Twitter trees

rstats
twitter
A little over a week ago, Hilary Parker tweeted out a poll about sending calendar invites that generated quite the repartee. It was quite popular – so much so that I couldn’t possible keep up with all of the replies! I personally am quite dependent on my calender, but I was intrigured to see what others had to say. This inspired me to try out some swanky R packages for visualizing trees.
Author

Lucy D’Agostino McGowan

Published

July 24, 2017

A little over a week ago, Hilary Parker tweeted out a poll about sending calendar invites that generated quite the repartee.

It was quite popular 💅 – so much so that I couldn’t possible keep up with all of the replies! I personally am quite dependent on my calender, but I was intrigued to see what others had to say. This inspired me to try out some swanky R packages for visualizing trees 🌳.

Load all the 📦s

library("dplyr")
library("ggraph")
library("igraph")
library("ggiraph")

Grab the tweets

We’re using Mike Kearney’s glorious rtweet package!

I tried a few iterations, but eventually ended up searching for all tweets since the tweet just prior to Hilary’s calendar inquiry, setting q = @hspter OR to:hspter OR hspter. Allegedly to:hspter should have done the trick, but that seemed to be missing some 🤷‍♀.

You can get twitter status ids from their urls like so gsub(".*status/", "", tweet_url)

tweets <- rtweet::search_tweets(q = "@hspter OR to:hspter OR hspter",
                                sinceId = 887022381809639424,
                                n = 2000, 
                                include_rts = FALSE)

tweets <- tweets %>%
  distinct()

I did some adventurous iterating to grab all the correct tweets by essentially grabbing all ids that replied to the original tweet, then all ids that replied to those replies, and so on, subsetting to only tweets involved in this particular tree.

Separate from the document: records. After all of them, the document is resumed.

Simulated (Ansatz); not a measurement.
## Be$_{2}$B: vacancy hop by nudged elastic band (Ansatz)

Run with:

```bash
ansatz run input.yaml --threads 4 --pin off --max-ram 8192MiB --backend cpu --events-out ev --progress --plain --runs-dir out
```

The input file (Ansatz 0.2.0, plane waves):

id <- "887493806735597568"
diff <- 1
while (diff != 0) {
id_next <- tweets %>%
  filter(in_reply_to_status_status_id %in% id) %>%
  pull(status_id)
id_new <- unique(c(id, id_next))
diff <- length(id_new) - length(id)
id <- id_new
}

all_replies <- tweets %>% 
  filter(in_reply_to_status_status_id %in% id)

I spent 5 minutes TOO LONG trying to decide how to spell replyee, by which I mean “one who is replied to”.

Pull the replyee and replier text

from_text <- all_replies %>%
  select(in_reply_to_status_status_id) %>%
  left_join(all_replies, c("in_reply_to_status_status_id" = "status_id")) %>%
  select(screen_name, text)

Set the text for the infamous tweet_0.

tweet_0 <- "@hspter: Do you like getting google calendar invites from your friends for lunches / coffees / etc.?"

For some reason ggiraph gets very 😭 about single quotes, so we must replace them.

to_text <- paste0(all_replies$screen_name, ": ", all_replies$text)
to_text <- gsub("'", "`", to_text)
from_text <- paste0(from_text$screen_name, ": ", from_text$text)
from_text <- gsub("'", "`", from_text)

Create the edges

edges <- tibble::tibble(
  from = from_text,
  to = to_text
) %>%
  mutate(from = ifelse(
    from == "NA: NA",
    tweet_0,
    from)
  )

Create the graph

graph <- graph_from_data_frame(edges, directed = TRUE)
V(graph)$tooltip <- V(graph)$name

set.seed(525)
p <- ggraph(graph, layout = "nicely") + 
  geom_edge_link() + 
  geom_point_interactive(aes(x, y, color = "red", alpha = 0.05, tooltip = tooltip)) +
  theme_void() + 
  theme(legend.position = "none")
ggiraph(code = print(p),
        width_svg = 10,
        zoom_max = 4)
Function `ggiraph()` is replaced by `girafe()` and will be removed soon.
Warning: Using the `size` aesthetic in this geom was deprecated in
ggplot2 3.4.0.
ℹ Please use `linewidth` in the `default_aes` field and
  elsewhere instead.

Isn’t that easier to navigate? I must admit I kind of love that it quite resembles a barely budding Cherry Blossom 💃.

P.S. A little text analysis

Coming at you 🔥 from the fresh-off-the-press Text Mining with R, let’s do a little sentiment analysis to see how folks were feeling while replying to this curiosity.

Check out an example just like this and more examples on the Text Mining with R website

library("tidytext")
#this will drop links & symbols
drop_pattern <- "https://t.co/[A-Za-z\\d]+|http://[A-Za-z\\d]+|&amp;|&lt;|&gt;|RT|https|ht"
unnest_pattern <- "([^A-Za-z_\\d#@']|'(?![A-Za-z_\\d#@]))"

all_replies %>% 
  mutate(text = stringr::str_replace_all(text, drop_pattern, "")) %>%
  unnest_tokens(word, 
                text, 
                token = "regex", 
                pattern = unnest_pattern) %>%
  inner_join(get_sentiments("bing"), by = "word") %>%
  count(word, sentiment, sort = TRUE) %>%
  ungroup() %>%
  group_by(sentiment) %>%
  top_n(5) %>%
  ungroup() %>%
  mutate(word = reorder(word, n)) %>%
  ggplot(aes(word, n, fill = sentiment)) +
  geom_col(show.legend = FALSE) +
  facet_wrap(~sentiment, scales = "free_y") +
  labs(y = "Contribution to sentiment",
       x = NULL) +
  coord_flip()

It looks like the poll represents the people! There seems to generally be more positive sentiment, with some strongly worded negative sentiment snuck in there 😉.